By Michael Sudarskis
Secretary General, Internatonal Urban Development Association

Sometimes cities are badly run, dirty and dilapidated. Many people however believe that it is still worth living in such city. Why? The City is a place that can take people to higher and more complex human levels, even in the most adverse conditions. A city is a place where people can learn to live with strangers, to share experiences and explore unfamiliar interests. Uniformity stupefies, while diversity stimulates mind and bodies. The city offers the inhabitants the opportunity to develop a richer awareness of themselves. This is the power of diversity: freedom from arbitrary identity which if exacerbated can become “a murderous identity”

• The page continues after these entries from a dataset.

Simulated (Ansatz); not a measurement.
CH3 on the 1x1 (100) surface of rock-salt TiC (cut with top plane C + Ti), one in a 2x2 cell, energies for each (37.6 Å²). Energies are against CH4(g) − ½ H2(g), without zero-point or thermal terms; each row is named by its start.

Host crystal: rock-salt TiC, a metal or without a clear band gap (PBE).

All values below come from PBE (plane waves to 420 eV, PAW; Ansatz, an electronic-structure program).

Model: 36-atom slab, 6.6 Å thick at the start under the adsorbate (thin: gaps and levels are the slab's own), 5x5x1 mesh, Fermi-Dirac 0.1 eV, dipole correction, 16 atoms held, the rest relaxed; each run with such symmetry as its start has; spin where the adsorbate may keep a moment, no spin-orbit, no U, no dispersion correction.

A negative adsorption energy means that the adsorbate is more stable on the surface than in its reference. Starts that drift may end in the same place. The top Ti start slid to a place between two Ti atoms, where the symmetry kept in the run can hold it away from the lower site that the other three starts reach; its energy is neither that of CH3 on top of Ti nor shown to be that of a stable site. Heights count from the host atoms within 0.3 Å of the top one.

Understanding the movements that affect the evolution of our cities refers primarily to those who make them: the inhabitants. How people understand and relate to their city? Mainly through the elements that constitute their daily lives: housing, public space, schools, jobs and workplace. To give the city back to its inhabitants implies to act on these different elements.

But what appears is that the people do not feel necessarily engaged in the production of their living environment. Social solidarity is crumbling, living together deteriorates, and trust relationships are weak. It is as if each person was seeing his city not as it is but as it says it is. What we might call the “media narrative” is creating a distorted reality giving way to a wary loneliness that undermines the traditional approaches. The democratic ideal on which was built our conception of the public debate is cracking. Many attempts were made to recover the initial inspiration through digital tools that are thought to be able to replace dialogue, head to head or face to face relations.

GIVING-THE-CITY-BACK-TO-ITS-INHABITANTSWe must question this new approach for the technical objects (the smart hype) are not political. They can be tools at the service of a political project provided that the project is previously and explicitly discussed. The political process must take into account changes affecting the lives of the people.

However, the technical objects say nothing of the profound and rapid changes of our societies. These technical tools imply a different approach of social life at the risk of destroying the traditional solidarity without creating new ones. The technical objects establish a mode of organization of society and minds where specialization compartmentalizes individuals, not giving everyone a direct responsibility in producing their living condition, with the consequences that one lose sight of the global dimension and, at the same time, local solidarity.

If we are not careful, we may find ourselves before a dreadful paradox; that is of expecting the tools created by the technical development to be the tools that should save the political process on which we built our cities. There is a real risk of fragmentation of the city. This fragmentation can upset the delicate “social contract”. As Jean- Jacques Rousseau states, “every human being is recognized as a social being who renounces absolute freedom in favour of the general interest, but also is recognized as an individual whose substantive civic and moral rights are protected”.

All this determines a choice of society which in turn gives sense to the city: the city is becoming a complex, shared and negotiated place shaped by social and cultural movements, a place that expresses both the recognition of diversity and of common values.

Obviously this is close to Utopia, but it leads to a variety of urban, social, economic and cultural practices: for example, the relationship between citizen engagement and public authority; Relations between public action and private initiatives; “Commons” and commodification; Relations between local initiatives and solidarity and national or supranational challenges; Citizen participation, access to rights, individual and civic liberties, and solutions from new technologies; transformations and possible changes in our ways of seeing, evaluating and acting.

The diversity of practices calls for more innovation in social, economic and political fields, and innovation is needed to design the sustainable and human development of tomorrow.

The real success of the G20 in China will depend on commitments made by the various urban and territorial actors either public, private or the civil society to implement those innovation that will give the City back to its inhabitants.